Mexico's Congress approved Thursday a long-awaited anti-money laundering law. While this law aims to attack the finances of Mexico's powerful drug cartels, both Mexicans and foreigners doing business or investing in Mexico should familiarize themselves with it, as new restrictions on certain cash purchases of real estate, jewelry, armored cars and other assets occurring within Mexico are imposed.

In particular, this law (a) forbids buyers and sellers from giving or accepting cash payments of over a $50,000 for Mexican real-estate purchases; (b) forbids cash purchases of more than $15,000 for automobiles or items like jewelry and lottery tickets; and (c) requires Mexican notaries (who, as opposed to US notaries, are specialized lawyers acting as public officers with jurisdiction over voluntary, non-contentious private law such as real estate transactions, incorporation of legal entities, wills, trusts and successions, among other acts) to report payments in Mexican transactions exceeding the established limits.  Violators can face up to 20 years in prison!

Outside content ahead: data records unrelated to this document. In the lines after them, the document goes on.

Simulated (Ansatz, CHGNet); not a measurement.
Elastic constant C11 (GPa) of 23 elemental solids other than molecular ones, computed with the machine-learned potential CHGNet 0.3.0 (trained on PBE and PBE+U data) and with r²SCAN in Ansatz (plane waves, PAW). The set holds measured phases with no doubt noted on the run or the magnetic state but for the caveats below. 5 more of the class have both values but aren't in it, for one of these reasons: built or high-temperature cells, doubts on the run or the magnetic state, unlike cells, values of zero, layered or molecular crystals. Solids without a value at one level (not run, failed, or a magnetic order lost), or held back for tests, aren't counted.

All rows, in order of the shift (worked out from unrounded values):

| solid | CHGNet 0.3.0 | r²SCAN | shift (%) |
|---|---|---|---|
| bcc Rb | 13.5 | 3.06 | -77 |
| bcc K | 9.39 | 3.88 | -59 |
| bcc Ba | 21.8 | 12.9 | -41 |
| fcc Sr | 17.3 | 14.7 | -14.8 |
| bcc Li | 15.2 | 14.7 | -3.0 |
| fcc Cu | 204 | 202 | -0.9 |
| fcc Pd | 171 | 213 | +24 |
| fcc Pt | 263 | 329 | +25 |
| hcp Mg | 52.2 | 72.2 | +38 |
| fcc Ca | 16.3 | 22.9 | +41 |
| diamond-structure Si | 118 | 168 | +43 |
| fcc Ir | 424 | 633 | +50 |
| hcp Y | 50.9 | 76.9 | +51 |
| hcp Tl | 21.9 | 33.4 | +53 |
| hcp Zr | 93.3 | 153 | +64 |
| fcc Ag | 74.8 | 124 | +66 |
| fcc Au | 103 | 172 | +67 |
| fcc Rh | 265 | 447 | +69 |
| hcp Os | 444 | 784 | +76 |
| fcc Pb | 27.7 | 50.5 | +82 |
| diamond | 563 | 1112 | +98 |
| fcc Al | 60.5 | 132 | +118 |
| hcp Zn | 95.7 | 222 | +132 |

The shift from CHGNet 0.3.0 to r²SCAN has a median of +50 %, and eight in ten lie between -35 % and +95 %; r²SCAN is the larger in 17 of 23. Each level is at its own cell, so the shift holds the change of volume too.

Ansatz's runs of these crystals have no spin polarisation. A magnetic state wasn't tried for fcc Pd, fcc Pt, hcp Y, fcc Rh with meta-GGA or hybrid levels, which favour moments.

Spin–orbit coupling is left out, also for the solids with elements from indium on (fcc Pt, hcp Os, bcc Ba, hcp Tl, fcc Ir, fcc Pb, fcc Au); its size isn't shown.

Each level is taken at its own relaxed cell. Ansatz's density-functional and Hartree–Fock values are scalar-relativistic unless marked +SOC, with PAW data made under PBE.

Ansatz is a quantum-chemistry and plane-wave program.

The type and amount of the restricted transactions are not that uncommon.  Thus, it is imperative for Mexicans and non-Mexicans alike to understand the new restrictions, limitations and reporting obligations established by this new law in order for them to avoid criminal liability for what would otherwise be a legal transaction. 

The bill now goes to President Calderon's office for ratification and is set to take effect in about nine months to give authorities time to prepare its enforcement. Accordingly, if all goes well, the law may come into effect in July of 2013.